Latest court ruling further underscores circuit split on groundwater conduit theory.
The US District Court for the Central District of Illinois has held that power plant owners are not liable under the Clean Water Act (CWA) for discharges of pollutants from coal ash disposal facilities through groundwater to waters of the US. The November 14 ruling is the latest in a series of recent defeats of CWA citizen suits premised on the so-called “groundwater conduit” theory.

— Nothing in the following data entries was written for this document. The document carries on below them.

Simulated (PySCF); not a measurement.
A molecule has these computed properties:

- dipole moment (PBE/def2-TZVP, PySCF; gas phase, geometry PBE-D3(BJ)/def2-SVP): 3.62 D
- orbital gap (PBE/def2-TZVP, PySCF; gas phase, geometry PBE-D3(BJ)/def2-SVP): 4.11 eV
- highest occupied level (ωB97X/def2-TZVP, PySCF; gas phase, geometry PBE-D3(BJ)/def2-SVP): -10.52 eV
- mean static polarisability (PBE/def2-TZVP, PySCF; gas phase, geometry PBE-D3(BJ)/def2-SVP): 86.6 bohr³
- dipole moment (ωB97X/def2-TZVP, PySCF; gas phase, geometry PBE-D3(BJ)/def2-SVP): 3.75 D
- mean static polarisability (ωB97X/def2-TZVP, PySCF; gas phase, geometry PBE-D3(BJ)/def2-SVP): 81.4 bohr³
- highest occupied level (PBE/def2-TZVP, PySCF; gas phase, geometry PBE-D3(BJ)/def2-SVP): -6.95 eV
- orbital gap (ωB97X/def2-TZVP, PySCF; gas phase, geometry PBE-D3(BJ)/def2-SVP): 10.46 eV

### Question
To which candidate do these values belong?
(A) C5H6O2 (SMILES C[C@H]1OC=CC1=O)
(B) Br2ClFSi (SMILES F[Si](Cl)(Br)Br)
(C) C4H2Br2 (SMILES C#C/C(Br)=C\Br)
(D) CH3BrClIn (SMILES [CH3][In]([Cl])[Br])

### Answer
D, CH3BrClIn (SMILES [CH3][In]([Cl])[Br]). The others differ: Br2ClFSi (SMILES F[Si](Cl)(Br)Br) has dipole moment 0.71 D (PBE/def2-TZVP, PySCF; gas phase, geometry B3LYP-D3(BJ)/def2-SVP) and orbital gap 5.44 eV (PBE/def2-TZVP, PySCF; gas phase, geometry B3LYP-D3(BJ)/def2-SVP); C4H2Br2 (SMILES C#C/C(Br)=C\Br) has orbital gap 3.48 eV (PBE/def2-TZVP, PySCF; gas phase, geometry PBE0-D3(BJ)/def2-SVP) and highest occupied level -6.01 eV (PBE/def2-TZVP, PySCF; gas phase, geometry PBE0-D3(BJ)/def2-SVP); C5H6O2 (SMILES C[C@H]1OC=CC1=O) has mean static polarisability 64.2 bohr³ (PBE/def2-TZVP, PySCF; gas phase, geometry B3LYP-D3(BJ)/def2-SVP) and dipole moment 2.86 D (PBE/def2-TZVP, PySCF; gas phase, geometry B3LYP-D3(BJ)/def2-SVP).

Plaintiffs in Prairie Rivers Network v. Dynegy Midwest Generation, LLC initiated a CWA citizen suit against the owners of the Vermilion Power Station, a retired coal-fired power plant in Illinois. Plaintiffs alleged that defendants unlawfully discharged pollutants into groundwater from unpermitted seeps in their coal ash disposal facility and this groundwater was hydrologically connected to the Middle Fork of the Vermillion River. The district court relied on prior US Court of Appeals for the Seventh Circuit precedent (outside the coal ash context), holding that the CWA does not govern discharges of pollutants into groundwater, even if there is a hydrologic connection between the groundwater and waters of the US. Unlike other recent cases evaluating CWA liability from coal ash facility seepage into groundwater, this court did not address whether the coal ash facility was a “point source” under the CWA, given the existing circuit court precedent on the groundwater conduit theory.